Europe

3 bears revisited: they've got a new home in Kosovo

  • In this photo taken on Aug. 4, 2016 Rocky and Smocky, two young brown bears, play at the courtyard of the Environment Ministry in the Albanian capital, Tirana, after being rescued from their owners in southernmost Saranda where they were exploited to lure customers for photographs. Some 50 bears have been taken from restaurants and resorts, or from beaches in western and southern Albania where people can pay to be photographed with one. (AP Photo/Hektor Pustina)

    In this photo taken on Aug. 4, 2016 Rocky and Smocky, two young brown bears, play at the courtyard of the Environment Ministry in the Albanian capital, Tirana, after being rescued from their owners in southernmost Saranda where they were exploited to lure customers for photographs. Some 50 bears have been taken from restaurants and resorts, or from beaches in western and southern Albania where people can pay to be photographed with one. (AP Photo/Hektor Pustina)  (The Associated Press)
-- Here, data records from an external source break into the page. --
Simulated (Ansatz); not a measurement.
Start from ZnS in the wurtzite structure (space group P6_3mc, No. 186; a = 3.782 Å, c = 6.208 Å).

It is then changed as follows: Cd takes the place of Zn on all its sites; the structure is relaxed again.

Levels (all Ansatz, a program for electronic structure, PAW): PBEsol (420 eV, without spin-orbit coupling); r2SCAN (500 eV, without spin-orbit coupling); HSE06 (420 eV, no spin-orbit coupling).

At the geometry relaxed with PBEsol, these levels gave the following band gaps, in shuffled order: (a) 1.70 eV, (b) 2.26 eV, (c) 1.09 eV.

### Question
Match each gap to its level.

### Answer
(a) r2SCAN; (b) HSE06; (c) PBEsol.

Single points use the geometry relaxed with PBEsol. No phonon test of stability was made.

  • In this Monday, Sept. 26, 2016 photo, Pashuk, a brown bear used for tourist attraction, walks around at the zoo park in the Albanian capital Tirana, a day prior to being taken to a sanctuary in Pristina, Kosovo.  Three bears have gone to a better place _ Kosovo. The brown bears _ Pashuk, Tomi and Xhina _ were released at the Forest of Bears sanctuary Tuesday in Pristina, Kosovo where Austria-based Four Paws International cares for them. (AP Photo/Hektor Pustina)

    In this Monday, Sept. 26, 2016 photo, Pashuk, a brown bear used for tourist attraction, walks around at the zoo park in the Albanian capital Tirana, a day prior to being taken to a sanctuary in Pristina, Kosovo. Three bears have gone to a better place _ Kosovo. The brown bears _ Pashuk, Tomi and Xhina _ were released at the Forest of Bears sanctuary Tuesday in Pristina, Kosovo where Austria-based Four Paws International cares for them. (AP Photo/Hektor Pustina)  (The Associated Press)

  • Male brown bear Pashuk leaves his enclosure for the first time, after being rescued from captivity, in Mramor, near Pristina, Kosovo, Tuesday, Sept. 27, 2016. Three bears have gone to a better place _ Kosovo. The brown bears _ Pashuk, Tomi and Xhina _ were released at the Forest of Bears sanctuary Tuesday in Pristina, Kosovo where Austria-based Four Paws International cares for them. (AP Photo/Visar Kryeziu)

    Male brown bear Pashuk leaves his enclosure for the first time, after being rescued from captivity, in Mramor, near Pristina, Kosovo, Tuesday, Sept. 27, 2016. Three bears have gone to a better place _ Kosovo. The brown bears _ Pashuk, Tomi and Xhina _ were released at the Forest of Bears sanctuary Tuesday in Pristina, Kosovo where Austria-based Four Paws International cares for them. (AP Photo/Visar Kryeziu)  (The Associated Press)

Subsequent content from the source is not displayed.